Category Archives: Applications Of Reinforcement Learning To Robots

Efficient sampling of the agent-world interaction in reinforcement learning through the use of simulators with diverse fidelity to the real system

Cutler, M.; Walsh, T.J.; How, J.P., Real-World Reinforcement Learning via Multifidelity Simulators, Robotics, IEEE Transactions on , vol.31, no.3, pp.655,671, June 2015, DOI: 10.1109/TRO.2015.2419431.

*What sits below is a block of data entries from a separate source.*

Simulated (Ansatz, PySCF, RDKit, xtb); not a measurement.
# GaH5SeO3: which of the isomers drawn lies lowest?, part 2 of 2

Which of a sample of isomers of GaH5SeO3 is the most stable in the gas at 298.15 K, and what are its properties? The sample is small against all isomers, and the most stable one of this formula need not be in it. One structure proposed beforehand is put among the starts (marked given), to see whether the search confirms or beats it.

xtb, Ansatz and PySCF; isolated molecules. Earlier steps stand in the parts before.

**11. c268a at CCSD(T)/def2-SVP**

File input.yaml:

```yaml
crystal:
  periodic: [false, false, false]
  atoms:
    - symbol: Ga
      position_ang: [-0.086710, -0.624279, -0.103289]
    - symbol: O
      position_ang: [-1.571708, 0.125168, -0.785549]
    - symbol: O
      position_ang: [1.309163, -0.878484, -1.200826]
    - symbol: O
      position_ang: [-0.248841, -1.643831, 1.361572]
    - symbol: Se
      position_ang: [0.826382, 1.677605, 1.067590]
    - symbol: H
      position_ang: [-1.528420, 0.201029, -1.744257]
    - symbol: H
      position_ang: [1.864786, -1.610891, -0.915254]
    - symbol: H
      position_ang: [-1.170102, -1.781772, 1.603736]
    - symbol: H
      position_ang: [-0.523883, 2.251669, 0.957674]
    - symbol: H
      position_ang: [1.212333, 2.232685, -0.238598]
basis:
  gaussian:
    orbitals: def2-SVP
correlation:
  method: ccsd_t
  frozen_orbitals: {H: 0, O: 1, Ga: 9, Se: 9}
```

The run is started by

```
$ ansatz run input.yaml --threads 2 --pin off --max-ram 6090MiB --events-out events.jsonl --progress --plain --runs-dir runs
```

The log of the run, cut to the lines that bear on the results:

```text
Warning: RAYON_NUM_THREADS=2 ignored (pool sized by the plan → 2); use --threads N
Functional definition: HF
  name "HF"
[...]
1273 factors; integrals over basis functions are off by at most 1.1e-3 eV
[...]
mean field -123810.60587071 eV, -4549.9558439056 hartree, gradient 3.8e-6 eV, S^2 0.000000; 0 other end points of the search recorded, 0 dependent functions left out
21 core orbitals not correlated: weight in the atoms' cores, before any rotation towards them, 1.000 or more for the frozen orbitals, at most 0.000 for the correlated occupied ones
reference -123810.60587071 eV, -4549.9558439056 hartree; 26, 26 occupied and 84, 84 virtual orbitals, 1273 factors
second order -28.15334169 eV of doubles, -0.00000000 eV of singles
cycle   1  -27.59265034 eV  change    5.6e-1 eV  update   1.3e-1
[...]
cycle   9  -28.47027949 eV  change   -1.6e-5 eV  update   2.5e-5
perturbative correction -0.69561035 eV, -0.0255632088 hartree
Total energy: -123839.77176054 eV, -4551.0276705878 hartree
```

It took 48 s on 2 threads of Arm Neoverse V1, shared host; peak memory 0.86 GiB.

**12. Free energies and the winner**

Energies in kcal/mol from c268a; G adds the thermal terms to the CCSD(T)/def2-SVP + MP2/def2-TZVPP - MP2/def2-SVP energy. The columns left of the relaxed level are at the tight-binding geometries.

Reinforcement learning (RL) can be a tool for designing policies and controllers for robotic systems. However, the cost of real-world samples remains prohibitive as many RL algorithms require a large number of samples before learning useful policies. Simulators are one way to decrease the number of required real-world samples, but imperfect models make deciding when and how to trust samples from a simulator difficult. We present a framework for efficient RL in a scenario where multiple simulators of a target task are available, each with varying levels of fidelity. The framework is designed to limit the number of samples used in each successively higher-fidelity/cost simulator by allowing a learning agent to choose to run trajectories at the lowest level simulator that will still provide it with useful information. Theoretical proofs of the framework’s sample complexity are given and empirical results are demonstrated on a remote-controlled car with multiple simulators. The approach enables RL algorithms to find near-optimal policies in a physical robot domain with fewer expensive real-world samples than previous transfer approaches or learning without simulators.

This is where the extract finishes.